China’s distant-water fishing fleet is once again engaging in suspicious and potentially illegal fishing near Argentine waters, demonstrating the limits of both regional and Chinese government attempts to rope in the country’s industry.
This year, in a re-run of last summer’s diplomatic debacle, some 350 Chinese-flagged vessels have been fishing off the Argentine coast since December, depleting fishing stocks and extending their stay via unregulated transshipments – a controversial practice of transferring catch onto a mother ship that allows vessels to launder illegally caught fish.
Between January 2018 and April 2021, satellite data shows that over 400 Chinese-flagged vessels – mostly squid jiggers that use bright lamps to draw squid to the surface at night – illegally pillaged the waters just outside Argentine territory for over 621,000 hours, according to a report released June 2 by conservation NGO Oceana.
In over 4,000 incidents, however, these vessels disappeared from public tracking systems for over 24 hours, most likely by turning off their Automatic Identification System (AIS) to avoid detection, a controversial practice that often masks criminal behavior such as crossing into sovereign waters to fish illegally, notes the report.
This three-year period includes April 2020, when some 100 squid jiggers, mostly Chinese-flagged, were caught fishing illegally in Argentina’s national waters with their public tracking devices apparently turned off, according to Pesca Con Ciencia.
Given the fleet’s annual fishing routes, the Chinese fleet will soon be heading parallel to Chilean and then Peruvian waters In response to the threat the fleet poses, Peru has strengthened its counter-illegal fishing legislation, while Chile is relying on heavier maritime surveillance protocols.
InSight Crime Analysis
The Chinese fishing fleet continues to constitute a profound and perennial threat to Argentina’s sovereignty, economy and biodiversity, with one expert calling the conflict “a literal war” over the billions of dollars in fish exports and survival of certain marine habitats.
After last year’s events, Argentina took firm action to combat Illegal, Unreported and Unregulated (IUU) fishing, which constitutes the sixth most lucrative global criminal economy, with estimated revenues of $15 to 36 billion, according to a 2017 report by Global Financial Integrity. Introducing stronger legislation, increasing fines and expanding maritime surveillance led the country to capture in 2020 the highest number of illegal vessels since 2006.
Likewise, the Chinese government appeared to take some, albeit minor, steps. These included closing squid-catching seasons for Chinese boats in certain South American waters from July to November and revising various articles in its Fisheries Law, including the blacklisting of repeat IUU-fishing offenders.
However, it has remained intransigent in other areas. Despite holding out hope that it would finally ratify the 2016 Port State Measures Agreement – designed to combat IUU fishing -- China still has not done so, and despite capping fuel subsidies for domestic fishing, it continues to artificially sustain its distant-water fishing vessels with an estimated $400 million annual fuel subsidy.
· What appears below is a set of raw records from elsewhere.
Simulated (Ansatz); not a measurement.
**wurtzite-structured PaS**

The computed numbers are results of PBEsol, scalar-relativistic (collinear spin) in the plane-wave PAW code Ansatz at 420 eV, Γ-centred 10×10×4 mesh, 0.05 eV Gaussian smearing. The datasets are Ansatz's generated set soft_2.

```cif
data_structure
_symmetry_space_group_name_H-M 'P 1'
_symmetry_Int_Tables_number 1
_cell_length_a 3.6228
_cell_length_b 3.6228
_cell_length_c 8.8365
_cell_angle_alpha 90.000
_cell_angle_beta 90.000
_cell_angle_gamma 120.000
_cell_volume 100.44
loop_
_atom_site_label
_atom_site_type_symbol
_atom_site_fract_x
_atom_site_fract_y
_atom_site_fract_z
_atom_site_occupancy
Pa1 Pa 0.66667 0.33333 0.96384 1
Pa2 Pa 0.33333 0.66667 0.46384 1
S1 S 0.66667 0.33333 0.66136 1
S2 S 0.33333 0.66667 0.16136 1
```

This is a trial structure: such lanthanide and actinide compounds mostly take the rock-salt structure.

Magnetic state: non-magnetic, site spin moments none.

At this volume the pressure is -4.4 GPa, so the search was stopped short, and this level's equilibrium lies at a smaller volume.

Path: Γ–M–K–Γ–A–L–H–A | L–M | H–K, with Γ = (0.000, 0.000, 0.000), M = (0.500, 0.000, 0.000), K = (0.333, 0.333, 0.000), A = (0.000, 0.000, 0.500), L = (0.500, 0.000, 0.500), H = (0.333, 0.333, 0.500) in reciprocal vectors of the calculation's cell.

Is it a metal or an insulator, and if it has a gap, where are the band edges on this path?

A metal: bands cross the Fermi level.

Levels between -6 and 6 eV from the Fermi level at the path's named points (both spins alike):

Nor has it cooperated much with its South American counterparts. For example, while vessels intent on IUU fishing can easily turn off their AIS, it is harder to turn off their Vessel Monitoring System (VMS), which transmits confidential location information to the vessel’s flag state at set intervals.
Sharing VMS data on its distant-water fleet would therefore be an effective way for China to crack down on bad actors – yet when, during a commission for a South Pacific fisheries management body in early 2021, Chile proposed a measure allowing coastal states to request VMS data from nearby fishing boats, China outright refused.